Around two years ago phishing attacks generally consisted of a badly worded e-mail that contained a link to an obviously fake Web site. These days the quality and quantity of phishing attacks has improved significantly but public awareness of the problem and security tools have helped minimise losses.
However, the WMF vulnerability that affects all versions of Windows and was only patched by Microsoft last week, could provide phishers with an unwelcome tool, according to Dan Hubbard, senior director at security firm Websense.
"We see a lot of Web sites that use vulnerabilities, some are two years old. They can do that because a lot of people don't have the patches. [Phishers] will use any means possible to get onto your machine but if there is something like the WMF exploit... they are going to use it," Hubbard told ZDNet Australia.
According to Hubbard the WMF exploit is already being used by phishers because it provides them with a way of stealing banking details without having to first trick the victim into giving up their details.

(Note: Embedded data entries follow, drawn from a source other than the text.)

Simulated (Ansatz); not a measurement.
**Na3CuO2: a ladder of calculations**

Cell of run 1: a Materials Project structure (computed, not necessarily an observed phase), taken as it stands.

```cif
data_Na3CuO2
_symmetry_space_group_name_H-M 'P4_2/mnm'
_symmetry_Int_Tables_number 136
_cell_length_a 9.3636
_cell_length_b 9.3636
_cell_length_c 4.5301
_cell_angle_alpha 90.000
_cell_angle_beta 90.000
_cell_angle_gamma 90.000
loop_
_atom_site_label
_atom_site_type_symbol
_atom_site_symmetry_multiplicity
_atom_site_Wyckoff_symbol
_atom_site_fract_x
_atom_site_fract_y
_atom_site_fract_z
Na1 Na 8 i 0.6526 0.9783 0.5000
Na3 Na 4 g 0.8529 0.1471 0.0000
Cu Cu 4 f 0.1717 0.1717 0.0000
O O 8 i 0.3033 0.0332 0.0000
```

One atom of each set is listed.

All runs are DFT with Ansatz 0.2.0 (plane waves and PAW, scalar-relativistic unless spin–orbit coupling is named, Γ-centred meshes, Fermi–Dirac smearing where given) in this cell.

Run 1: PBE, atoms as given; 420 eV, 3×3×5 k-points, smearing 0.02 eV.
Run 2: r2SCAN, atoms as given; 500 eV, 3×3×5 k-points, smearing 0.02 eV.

"They still get a lot of people with the 'old tactics' but now by simply visiting a Web site -- it doesn't even have to be a bank web site -- they drop a keylogger onto your machine and use the vulnerability that may not be fixed," said Hubbard.
The flaw will come as something of a body blow to financial institutions who have spent the past two years educating their customers to avoid suspicious e-mails.
A spokesperson from the National Australia Bank, which was last week targeted by an 'old style' phishing attack, told ZDNet Australia that the bank's customers were not falling for the old tricks anymore.
"Our customers have a very high awareness about phishing now. We have an Internet security team that work around the clock when these things occur. We haven't had any reported losses during that time," the spokesperson said.
A Commonwealth Bank spokesperson agreed that online banking customers are more aware of the potential dangers of phishing e-mails.
"One of the pleasing things is that customers are a lot more alert to these types of attacks and know not to respond to them. They are aware that banks do not contact any of their customers by e-mail asking for information on their account," the spokesperson said.
Websense's Hubbard said, however, that although banks have done well to educate their customers, phishing has moved on.
"The problem is not decreasing, it is changing. [The banks] are correct that people are getting wise to clicking on e-mail links... But cybercriminals have realised that there is a lot of money to be made and are shifting the way they gather information from end users by using vulnerabilities to install keyloggers and screen scrapers," said Hubbard.